“Enrollment growth has not grown at the same pace as application growth, in part because funding for increased enrollment at UC has not kept pace with demand,” Beechem said. “UC today educates 90,000 more students than we did in the year 2000, yet our funding from the state of California has remained flat."
Anna Kate Stephenson, a first-year student at UC Berkeley, said increased application numbers naturally lead to more students being denied.
“This definitely impacts in-state high schoolers negatively since out-of-state students have higher tuition and UC schools want their extra money,” she said. “Because of this, out-of-state students are more competitive and the applicant pool as a whole is getting more competitive.”
Stephenson said it’s good that the UC system is becoming more academically rigorous and renowned, but only if schools are accepting students for the right reasons.
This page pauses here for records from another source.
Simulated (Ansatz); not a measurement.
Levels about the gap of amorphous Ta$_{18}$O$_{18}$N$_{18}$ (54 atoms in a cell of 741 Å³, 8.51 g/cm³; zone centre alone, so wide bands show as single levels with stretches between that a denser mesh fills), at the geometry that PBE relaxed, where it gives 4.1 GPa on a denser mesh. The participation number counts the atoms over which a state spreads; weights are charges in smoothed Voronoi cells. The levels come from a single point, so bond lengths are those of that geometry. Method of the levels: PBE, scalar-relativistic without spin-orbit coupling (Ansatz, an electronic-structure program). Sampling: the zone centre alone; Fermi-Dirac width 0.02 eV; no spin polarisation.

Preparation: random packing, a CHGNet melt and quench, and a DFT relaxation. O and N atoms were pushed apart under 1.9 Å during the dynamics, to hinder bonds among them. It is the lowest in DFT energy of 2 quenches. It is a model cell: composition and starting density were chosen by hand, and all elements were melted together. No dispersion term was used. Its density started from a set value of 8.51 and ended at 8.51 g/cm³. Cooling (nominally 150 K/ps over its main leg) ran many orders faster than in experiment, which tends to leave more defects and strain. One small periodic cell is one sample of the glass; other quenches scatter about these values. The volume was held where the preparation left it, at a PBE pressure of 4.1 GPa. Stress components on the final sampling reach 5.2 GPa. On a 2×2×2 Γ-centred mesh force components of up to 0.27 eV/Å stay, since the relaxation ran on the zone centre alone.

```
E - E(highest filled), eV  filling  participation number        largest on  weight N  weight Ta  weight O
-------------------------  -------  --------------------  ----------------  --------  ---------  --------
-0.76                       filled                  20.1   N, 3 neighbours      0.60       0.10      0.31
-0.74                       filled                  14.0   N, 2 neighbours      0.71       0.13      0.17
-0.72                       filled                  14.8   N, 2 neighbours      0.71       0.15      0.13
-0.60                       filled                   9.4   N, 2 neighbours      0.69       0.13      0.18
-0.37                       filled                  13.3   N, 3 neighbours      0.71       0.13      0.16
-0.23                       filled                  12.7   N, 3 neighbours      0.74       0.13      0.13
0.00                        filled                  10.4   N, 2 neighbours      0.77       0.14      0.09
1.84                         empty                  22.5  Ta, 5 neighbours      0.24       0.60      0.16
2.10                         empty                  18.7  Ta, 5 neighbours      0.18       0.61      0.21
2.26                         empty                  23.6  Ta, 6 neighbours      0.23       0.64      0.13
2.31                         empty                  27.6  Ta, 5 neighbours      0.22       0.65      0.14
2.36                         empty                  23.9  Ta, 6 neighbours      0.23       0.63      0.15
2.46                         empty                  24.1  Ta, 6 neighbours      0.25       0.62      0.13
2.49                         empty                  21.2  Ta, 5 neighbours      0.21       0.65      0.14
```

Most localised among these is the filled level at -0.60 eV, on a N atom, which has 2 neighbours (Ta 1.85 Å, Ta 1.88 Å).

“It’s improving the overall brain power of the school, but I don’t think it’s a positive thing if schools are accepting students for the wrong reasons, like money,” she said. “The cost of tuition is rising at UCs, but you’re starting to get less for the high price because resources are being spread thinner to accommodate the increase in students.”
Jamison Fee, director of college counseling at Cape Fear Academy, said changes in UNC-system admissions have yet to reach the level of UC schools.
“I think what’s happened in the UC system is those lower-level UC schools have started gobbling up the international students,” he said. “With that happening, there’s less space for the traditional B+ and B student that used to be able to get in.”
UNC-Chapel Hill has seen an increase in admissions difficulty this year, Fee said.
“This year was very different,” he said. “Kids that would’ve been deferred or outright accepted last year got denied. On the other hand, schools like UNC-W, App State, UNC-Asheville, UNC-G — those are still good schools for our kids that have a 24 or 25 on the ACT and above a 3.0 average GPA.”
Fee said this trend is the result of a larger quantity of applications and a focus on rural county admissions. UNC-Chapel Hill received a record-breaking 43,384 applications for fall 2018 admission, a 6 percent increase from last year.
“There’s more kids applying, there’s a focus on rural areas — so I thought for this year that’s why some of our kids didn’t get in that typically would have,” he said. “Outside of that, it just depends ... What does Chapel Hill want their incoming class to look like? That’s unknown to me.”
Increased access to free ACT and SAT test prep may also play a role, Fee said.
“Through Khan Academy and things like that, lower socioeconomic students who may not have had access to a tutor due to finances — if they’re a hardworking kid and they really want to do it — can put in the time and effort to be a serious contender for highly selective schools,” he said.